Your every block or so drugstore chain, Walgreens, announced yesterday that their third quarter profits were down to 53 cents a share, from 58 cents a share in the same quarter last year. To combat the sting of consumers clinging so tightly to their pocketbooks, Walgreens is making some in-store changes, such as offering less "same or similar" product options for their customers. The idea is that their customers will be able to make quicker purchase decisions and will have the added benefit of additional different products to purchase, which can be stocked on the freed up shelf space.
Yours truly (like third-person talking "Jimmy" from the classic Seinfeld episode) has noticed a similar trend going on with office supply stores, when trying to buy such basic staples as ballpoint pens. When asking a clerk of an unnamed major office supply store why one of the major pen suppliers was not being carried anymore, he responded by saying that their purchasing for those products had been changed to a "bidding type system". I can only assume that the lowest price/highest margin products were being ok'd for purchase by their buyers and were eventually creeping their way to store shelves.

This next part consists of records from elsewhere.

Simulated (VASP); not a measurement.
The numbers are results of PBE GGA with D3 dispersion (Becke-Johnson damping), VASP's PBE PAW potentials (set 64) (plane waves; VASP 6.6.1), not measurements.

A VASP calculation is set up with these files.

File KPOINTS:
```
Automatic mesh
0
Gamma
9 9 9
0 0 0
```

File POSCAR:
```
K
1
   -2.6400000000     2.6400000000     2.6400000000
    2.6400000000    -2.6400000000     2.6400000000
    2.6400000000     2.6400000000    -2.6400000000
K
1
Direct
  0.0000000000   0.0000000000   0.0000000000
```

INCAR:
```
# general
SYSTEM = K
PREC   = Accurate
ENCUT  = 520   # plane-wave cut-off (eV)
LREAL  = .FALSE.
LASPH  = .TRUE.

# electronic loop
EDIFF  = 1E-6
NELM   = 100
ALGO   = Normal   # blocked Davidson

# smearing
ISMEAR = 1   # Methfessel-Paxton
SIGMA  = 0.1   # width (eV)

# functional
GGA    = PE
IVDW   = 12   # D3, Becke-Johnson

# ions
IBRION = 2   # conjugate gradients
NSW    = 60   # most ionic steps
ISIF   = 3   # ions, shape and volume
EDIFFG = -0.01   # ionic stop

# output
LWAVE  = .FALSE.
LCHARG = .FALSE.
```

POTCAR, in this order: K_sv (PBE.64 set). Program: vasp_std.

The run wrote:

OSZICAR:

This type of merchandising makes consumers make bad purchase decisions (and can lead to more returns and discontinued patronage) by having them buy something that doesn't fit their needs, is not a good perceived value or is purchased solely due to time constraints. Consumers may be willing to buy something that is not to their best liking one time, but eventually they will frequent and migrate to the stores that have more/better purchase options.
Jimmy doesn't like less product options when shopping... In fact, Jimmy and less product options "kind of clash"....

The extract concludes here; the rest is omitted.